Assistant Attorney General for National Security John P. Carlin, U.S. Attorney Preet Bharara for the Southern District of New York and Administrator Michele Leonhart of the Drug Enforcement Administration (DEA) announced today the extradition of Cristian Vintila, 44, Massimo Romagnoli, 43, and Virgil Flaviu Georgescu, 42, international arms traffickers charged with conspiring to sell large quantities of military-grade weaponry to the Fuerzas Armadas Revolucionarias de Colombia (the FARC) – a designated foreign terrorist organization – to be used to kill officers and employees of the United States in Colombia. Vintila, Georgescu, and Romagnoli, all of whom were arrested in December 2014, were extradited from Montenegro yesterday and will be arraigned in front of U.S. District Court Judge Ronnie Abrams later today.

“As alleged, these three men were ready and willing merchants of death, poised to sell sophisticated weapons to a terrorist organization,” said U.S. Attorney Bharara.  “It is further alleged that they conspired to sell the weaponry with the understanding that it would be used to shoot down American aircraft and kill American officers.  We once again laud the efforts of the DEA to stem the flow of lethal weapons that could be aimed at U.S. officers and to deter weapons traffickers who mean harm to the United States.”
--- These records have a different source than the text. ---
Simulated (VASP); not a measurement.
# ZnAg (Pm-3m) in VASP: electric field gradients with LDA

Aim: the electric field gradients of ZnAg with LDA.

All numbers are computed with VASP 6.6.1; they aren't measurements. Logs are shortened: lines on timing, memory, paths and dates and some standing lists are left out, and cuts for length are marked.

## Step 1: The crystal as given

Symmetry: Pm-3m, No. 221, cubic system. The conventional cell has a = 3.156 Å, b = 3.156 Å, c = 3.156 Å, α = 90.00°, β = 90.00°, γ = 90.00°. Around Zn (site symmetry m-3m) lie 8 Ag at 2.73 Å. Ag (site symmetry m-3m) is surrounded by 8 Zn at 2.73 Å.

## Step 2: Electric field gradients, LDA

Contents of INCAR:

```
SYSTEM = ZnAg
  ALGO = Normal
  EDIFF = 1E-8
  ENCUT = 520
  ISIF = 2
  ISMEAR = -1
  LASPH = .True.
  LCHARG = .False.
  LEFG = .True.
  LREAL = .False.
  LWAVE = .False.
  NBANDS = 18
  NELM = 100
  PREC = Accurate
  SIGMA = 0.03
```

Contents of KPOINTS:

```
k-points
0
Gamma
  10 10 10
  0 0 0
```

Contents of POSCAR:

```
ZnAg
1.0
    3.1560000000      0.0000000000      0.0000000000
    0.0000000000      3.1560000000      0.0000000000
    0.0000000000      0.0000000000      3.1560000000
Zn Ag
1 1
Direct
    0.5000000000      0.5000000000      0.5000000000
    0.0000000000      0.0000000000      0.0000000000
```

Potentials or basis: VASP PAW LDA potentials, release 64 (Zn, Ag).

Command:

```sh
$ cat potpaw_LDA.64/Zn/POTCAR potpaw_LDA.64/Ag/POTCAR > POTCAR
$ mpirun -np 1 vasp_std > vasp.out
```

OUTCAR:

According to the Indictment, which was unsealed in December 2014:

Since at least May 2014, Vintila has been a Romania-based weapons trafficker, Romagnoli has been a Europe-based weapons trafficker, who is able to procure fraudulent end-user certificates (EUCs) for military-grade weaponry, and Georgescu has been a Romania-based weapons broker.  Between May and October 2014, Vintila, Romagnoli, and Georgescu conspired to sell an arsenal of weapons, including machine guns and anti-aircraft cannons, with the understanding that the weapons would go to the FARC to be used by FARC against the United States.  During a series of recorded telephone calls and in-person meetings, Vintila, Romagnoli and Georgescu agreed to sell the weapons to three confidential sources working with the DEA (the CSs), who represented that they were acquiring these weapons for the FARC.  Vintila, Romagnoli and Georgescu agreed to provide these weapons to the CSs with the specific understanding that the weapons would be used to kill officers and employees of the United States and, in particular, to shoot down American helicopters and airplanes.  Romagnoli further agreed to provide fraudulent EUCs in order to make the illegal sale of weapons look legitimate.

During their recorded meetings, Vintila and Romagnoli provided the CSs with catalogues of military-grade weapons they were prepared to provide the FARC.  Vintila gave the CSs a catalogue of weapons that included pistols, machine guns and other high-powered weaponry, and Romagnoli showed the CSs a catalogue that included automatic weapons and shoulder-fired rocket launchers.  Romagnoli additionally showed one of the CSs a sample fraudulent EUC.  Vintila, Romagnoli, and Georgescu also discussed the logistics of receiving payment for the weapons from the CSs and delivering the weapons to the FARC.

The indictment charges Vintila, Romagnoli, and Georgescu, with two separate terrorism offenses:

Count one charges all three defendants with conspiracy to kill U.S. officers or employees.  If convicted of count one, the defendants each face a maximum sentence of life in prison.  Count two charges all three defendants with conspiracy to provide material support or resources to a designated foreign terrorist organization, the FARC.  If convicted of count two, the defendants each face a maximum sentence of 15 years in prison.  The statutory maximum sentences are prescribed by Congress and are provided here for informational purposes only, as any sentencing of the defendants will be determined by the judge.

The allegations contained in the indictment are merely accusations, and the defendants are presumed innocent unless and until proven guilty.